A short five weeks after the Interstate 35W bridge collapsed, killing 13, Minnesota’s leaders have already dropped their push for prompt attention to hundreds of other structurally deficient spans around the state that are new disasters waiting to happen.

It’s a shame and an outrage, and most of the blame belongs to Gov. Tim Pawlenty, who quickly qualified his apparent U-turn on tax policy in the wake of the bridge tragedy to the point of meaninglessness. His bottom line, expressed to legislative leaders, was that the gasoline tax, which all Minnesotans pay to fund roads and bridges, could only be raised if the income tax, which falls heaviest on the wealthy, were cut.
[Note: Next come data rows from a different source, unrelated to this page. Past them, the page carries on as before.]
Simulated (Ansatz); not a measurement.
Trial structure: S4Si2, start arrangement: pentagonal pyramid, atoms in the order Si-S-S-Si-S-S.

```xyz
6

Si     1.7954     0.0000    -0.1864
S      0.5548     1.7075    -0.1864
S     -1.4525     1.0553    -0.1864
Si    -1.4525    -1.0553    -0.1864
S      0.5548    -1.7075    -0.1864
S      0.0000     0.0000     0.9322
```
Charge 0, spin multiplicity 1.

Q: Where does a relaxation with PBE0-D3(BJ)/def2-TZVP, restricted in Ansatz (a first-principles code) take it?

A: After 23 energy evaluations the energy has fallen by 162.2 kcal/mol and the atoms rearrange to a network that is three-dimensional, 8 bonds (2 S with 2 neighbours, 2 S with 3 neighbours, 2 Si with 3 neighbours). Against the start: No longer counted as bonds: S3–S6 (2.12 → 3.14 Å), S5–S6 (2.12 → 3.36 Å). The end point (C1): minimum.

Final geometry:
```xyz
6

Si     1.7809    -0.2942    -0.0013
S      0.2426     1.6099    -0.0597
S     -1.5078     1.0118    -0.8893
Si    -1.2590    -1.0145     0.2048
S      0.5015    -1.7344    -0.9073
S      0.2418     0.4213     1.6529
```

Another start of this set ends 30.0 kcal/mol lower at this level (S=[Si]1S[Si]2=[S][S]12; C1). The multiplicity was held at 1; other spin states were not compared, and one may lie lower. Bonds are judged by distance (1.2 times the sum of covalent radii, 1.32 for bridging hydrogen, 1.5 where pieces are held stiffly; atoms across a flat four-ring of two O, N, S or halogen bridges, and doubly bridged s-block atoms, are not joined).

Opinion: Who loses without a special session?

Not coincidentally, that would reduce state investments in education and health care, which are ordinary Minnesotans’ vital thoroughfares to the upper tax brackets.

Questions of tax fairness aside, the biggest losers from the apparent collapse of negotiations toward a special session of the Minnesota Legislature are folks in Greater Minnesota.

There are hundreds more bad bridges in rural parts of the state than in the metro area. But comprehensive transportation and bonding bills that would finance long-neglected repair and replacement of them are now off the table until next year.

“What’s it going to take?” asks Glen Johnson of the International Union of Operating Engineers, whose members build roads and bridges. “How big of a tragedy will it take for our governor to wake up?”

Flood-ravaged rural southeastern Minnesota will have to wait for much-needed state relief, as well. Pawlenty’s early release of state aid to the area will help local governments keep cash flowing in the short term, but it does nothing to actually repair damaged homes, businesses and public infrastructure. FEMA estimates that cost at $68 million, some of which must be picked up by new state funds.

Gone, too, is the hope of many homeowners in Greater Minnesota for property tax relief via increased local government aid. According to the Coalition of Greater Minnesota Cities, 70 municipalities outside the Twin Cities, places such as Bemidji and Worthington, would reap more than $25 million from revival of the bipartisan tax bill that won large legislative majorities last spring. For example, the bill’s increased state aid would allow Winona to slash its proposed 16 percent increase in property taxes all the way to 2 percent.

Pawlenty has said he supports the bill’s closing of corporate tax loopholes and the relief for local property taxpayers that it would fund, but he vetoed those provisions last spring in a side dispute over how to forecast the state’s budget.

Whatever the governor’s motivation, the winners again were big businesses and the wealthy and the losers were ordinary Minnesota taxpayers. They, by the way, have been forking over more than $1 billion a year in property taxes just for local roads and bridges.

Which brings us back to the reasons a special session was being discussed at all. Those who have watched the deterioration of Minnesota’s roads and bridges most closely say it reached crisis stage long before Aug. 1.

Bipartisan legislators responded with comprehensive transportation funding in 2005 and this year, only to be rebuffed by Pawlenty vetoes.

Fortunately, time hasn’t run out. The governor and legislative leaders should come together for a bipartisan special session that addresses the state’s emergency needs while laying out a vision for Minnesota’s future.